'Rocketman' Soars With Warts and All Elton John Story [Review]
After 2018's biopic Bohemian Rhapsody about Queen frontman Freddie Mercury, it seems that it's time for retrospectives looking into the lives and careers of some of the late 20th-century musical icons. Where Rhapsody was a super-sanitized and wildly fictionalized account of Mercury's career, Rocketman, starring Taron Egerton as the similarly unique Elton John, is a fantasy-laced full-bore musical that carries far more truth and energy than it's predecessor.
To be clear, Rocketman is a musical. In the midst of a scene of Elton in a full concert costume, he is addressing a rehab support group and his childhood self walks in and begins to pick up the underlying message of his life (using one of his songs as the basis), and it bursts into a full flashback sequence with full dance company on his childhood street. It uses a frame device of Elton talking though his life and his myriad additions and sins to the group, segueing into various scenes.
While this film is indeed well landed into a fever-dream type of fantasy world, the messages it's expressing doesn't shy away from the evils of the world. Be it from an agent / lover (played by Game of Thrones' Richard Madden) who makes no bones about the fact that he really couldn't care less if Elton lives or dies from drugs or the alcohol, he'll still be making his percentage, or from himself when he turns on BFF and songwriter extraordinaire, Bernie Taupin (played by Jamie Bell).

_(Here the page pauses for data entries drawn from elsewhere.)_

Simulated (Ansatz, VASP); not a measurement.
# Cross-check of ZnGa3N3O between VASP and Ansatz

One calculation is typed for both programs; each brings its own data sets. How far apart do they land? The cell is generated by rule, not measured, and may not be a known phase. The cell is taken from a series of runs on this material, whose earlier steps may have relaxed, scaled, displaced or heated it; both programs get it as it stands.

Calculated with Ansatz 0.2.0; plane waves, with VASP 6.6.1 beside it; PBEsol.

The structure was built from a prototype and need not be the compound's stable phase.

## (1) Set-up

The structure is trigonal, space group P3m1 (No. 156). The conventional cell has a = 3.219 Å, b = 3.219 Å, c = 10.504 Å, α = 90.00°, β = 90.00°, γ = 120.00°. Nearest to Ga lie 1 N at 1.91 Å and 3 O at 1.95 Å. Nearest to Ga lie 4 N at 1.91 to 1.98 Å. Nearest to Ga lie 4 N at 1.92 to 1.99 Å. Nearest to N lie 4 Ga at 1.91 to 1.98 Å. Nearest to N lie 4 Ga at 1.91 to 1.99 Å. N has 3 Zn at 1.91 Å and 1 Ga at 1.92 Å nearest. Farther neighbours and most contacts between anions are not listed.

Egerton has an energy about him and his ability to do a more than solid turn on stage singing as Elton that keeps the film hopping. As with Elton's music, it's the kind of earworms that get into your head and stay with you to the point that you'll likely queue some up on iTunes as soon as you get to the car.
Rocketman is a solid, entertaining look at a performer that has endured for decades. It's also a better musical than La La Land.